Of course, having no prosecutorial background in no way guarantees that a candidate reforms the office, nor does such a background preclude changes. But in expanding what credentials are considered relevant for a state’s attorney, these candidates can at least fuel the conversation on what that office is for.
In 2019, a number of candidates with backgrounds as public defenders or defense attorneys won elections for prosecutor by running on platforms that emphasizes reform and decarceration, including Chesa Boudin in California, and Buta Biberaj, Parisa Dehghani-Tafti, and Jim Hingeley in Virginia.

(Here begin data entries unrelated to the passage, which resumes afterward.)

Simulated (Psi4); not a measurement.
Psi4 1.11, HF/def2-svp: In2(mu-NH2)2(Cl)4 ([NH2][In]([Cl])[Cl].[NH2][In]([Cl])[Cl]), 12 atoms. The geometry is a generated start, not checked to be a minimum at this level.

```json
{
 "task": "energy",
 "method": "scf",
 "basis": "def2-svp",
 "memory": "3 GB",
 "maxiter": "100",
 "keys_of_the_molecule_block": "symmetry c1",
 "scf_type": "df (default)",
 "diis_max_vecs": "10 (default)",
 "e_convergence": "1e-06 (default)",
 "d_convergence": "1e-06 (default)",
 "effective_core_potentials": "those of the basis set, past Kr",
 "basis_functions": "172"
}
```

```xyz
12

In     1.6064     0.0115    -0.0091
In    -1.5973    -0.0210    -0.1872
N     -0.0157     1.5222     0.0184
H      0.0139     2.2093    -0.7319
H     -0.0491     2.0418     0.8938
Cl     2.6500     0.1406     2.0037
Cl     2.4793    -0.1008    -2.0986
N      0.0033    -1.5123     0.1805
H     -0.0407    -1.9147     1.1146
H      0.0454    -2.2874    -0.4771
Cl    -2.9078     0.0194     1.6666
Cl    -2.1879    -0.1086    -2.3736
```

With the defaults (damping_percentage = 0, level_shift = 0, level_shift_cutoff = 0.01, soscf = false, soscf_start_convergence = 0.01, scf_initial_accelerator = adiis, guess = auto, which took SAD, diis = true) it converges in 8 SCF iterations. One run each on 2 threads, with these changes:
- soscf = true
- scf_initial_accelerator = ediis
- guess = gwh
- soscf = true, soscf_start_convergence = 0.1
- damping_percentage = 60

Afeef, Rinehart, and Wilhelmi all said they were inspired by the recent nationwide wins by reform candidates. And Afeef and Wilhelmi both affirmed that they view reducing the incarceration rate as part of their platforms. None provided a specific metric of how much they would reduce prison admissions.
A neighboring example that may offer a useful pointer is Cook County (Chicago), where the number of people sentenced to jail or prison dropped by nearly by 20 percent in 2018 under State’s Attorney Kim Foxx, with a concurrent decline in the county’s crime rate. Cook County, which is home to more than 5 million people, also votes this year.
The largest of the three other counties is Lake, with more than 700,000 residents. Rinehart is running as a Democrat against Nerheim, the Republican incumbent. DeKalb will also come down to the general election; Wilhelmi, a Democrat, faces GOP State’s Attorney Rick Amato.
In Kane County, home to more than 500,000 people, Republican Joseph McMahon is retiring. The only GOP candidate is Robert Spence, a former prosecutor and judge who casts himself as a continuity candidate. The two Democrats running are Afeef and Jamie Mosser, who works as a prosecutor in the state’s attorney’s office and says she would set up new diversion opportunities for people with mental health or addiction issues.
These are just a few of the 102 Illinois counties with prosecutorial elections in 2020. The filing deadline for candidates to run as a Democrat or Republican passed last week, and so I looked at the electoral landscape across the 21 counties with at least 75,000 residents.
A bare majority of these counties—11 of 21—drew more than one candidate.
Primary elections are on March 17, and the general election is on Nov. 3.
In the remaining ten counties, only the incumbent filed by the Dec. 2 major-party deadline. This most likely cuts short electoral debates about their record and policies before any campaign has gotten underway. Still, independent and third-party candidates can enter the race through June. DuPage, a Cook County neighbor, is the largest county with an unopposed incumbent; Bob Berlin, a Republican, has fought many criminal justice reforms during his tenure.
All candidates across these 21 counties can be found in our master list here. This map shows the candidates in the 11 contested elections:
Below are some additional preliminary stakes in these largest jurisdictions. The Political Report will return to many of these races in more details throughout 2020.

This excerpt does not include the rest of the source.